Sports

Saban: No reason to leave Alabama for NFL

FORT LAUDERDALE, Fla. — History tells us that when it comes to his professional career plans, Nick Saban is not to be trusted.

A lot of folks here still are more than a little ticked off at Saban for denying six years ago he was leaving the Miami Dolphins for Alabama.

“Well, I guess I have to say it,’’ Saban said straight into a bank of TV cameras. “I won’t be the coach at Alabama.”

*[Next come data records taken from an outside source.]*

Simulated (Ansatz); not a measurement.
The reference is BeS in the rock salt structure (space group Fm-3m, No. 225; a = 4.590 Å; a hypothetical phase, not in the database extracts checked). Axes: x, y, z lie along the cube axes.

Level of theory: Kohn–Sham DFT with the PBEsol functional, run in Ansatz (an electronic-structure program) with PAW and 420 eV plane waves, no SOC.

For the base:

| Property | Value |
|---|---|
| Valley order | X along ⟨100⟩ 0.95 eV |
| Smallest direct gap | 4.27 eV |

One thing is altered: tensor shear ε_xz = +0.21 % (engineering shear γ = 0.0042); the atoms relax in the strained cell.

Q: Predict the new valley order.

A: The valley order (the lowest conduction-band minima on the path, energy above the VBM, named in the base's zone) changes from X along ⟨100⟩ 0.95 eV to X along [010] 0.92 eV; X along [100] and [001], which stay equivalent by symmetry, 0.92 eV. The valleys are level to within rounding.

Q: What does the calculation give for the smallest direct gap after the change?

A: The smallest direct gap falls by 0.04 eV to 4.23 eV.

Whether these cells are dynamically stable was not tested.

Six years later, Saban has won three BCS national championships at Alabama, including Monday night’s 48-14 beatdown of Notre Dame, a game that was over in the first quarter. It allowed Brent Musburger plenty of time to make Katherine Webb, quarterback A.J. McCarron’s girlfriend, the most popular cover girl not named Kate Upton.

This last Alabama title, No.15 if you’re counting, exceeds all the others for several reasons:

1. Alabama is the cool school: Come to Tuscaloosa, date Miss Alabama, win multiple national titles, get drafted. Repeat.

2. Alabama is the first school in the BCS era to win back-to-back titles and just the third to win three crowns in four years. Cool.

3. Alabama had eight players drafted last season, and the haul could hit 10 this year depending on which players leave early.

So now we’ve got to wonder if Saban won’t go Pete Carroll on us and decide he wants one more shot at the NFL. He failed miserably with the Dolphins, where his dictatorial style divided the roster. There are openings in the NFL, but Saban made it crystal clear yesterday he knows the college game is where he belongs.

“How many times do you think I’ve been asked to put it to rest?’’ he said. “And I’ve put it to rest, and you continue to ask it.

“I think somewhere along the line you’ve got to choose. You learn a lot from the experiences of what you’ve done in the past. I came to the Miami Dolphins, what, eight years ago for the best owner, the best person that I’ve ever had the opportunity to work for.

“And in the two years that I was here, had a very, very difficult time thinking that I could impact the organization in the way that I wanted to or the way that I was able to in college, and it was very difficult for me, because there’s a lot of parity in the NFL, there’s a lot of rules in the NFL.’’

“And people say you can draft the players that you want to draft; you can draft a player that’s there when you pick. It might not be the player you need, it might not be the player you want. You’ve got salary cap issues. We had them here. You’ve got to have a quarterback. We had a chance to get one here; sort of messed it up.

“So I didn’t feel like I could impact the team the same way that I can as a college coach in terms of affecting people’s lives personally, helping them develop careers by graduating from school, off the field, by helping develop them as football players, and there’s a lot of self”‘gratification in all that, all right.

“So I kind of learned through that experience that maybe this is where I belong, and I’m really happy and at peace with all that. So no matter how many times I say that, y’all don’t believe it, so I don’t even know why I keep talking about it. ’’

Keep in mind this was the giddy mood Saban was in less than 12 hours after winning his fourth title — three at Alabama, one at LSU.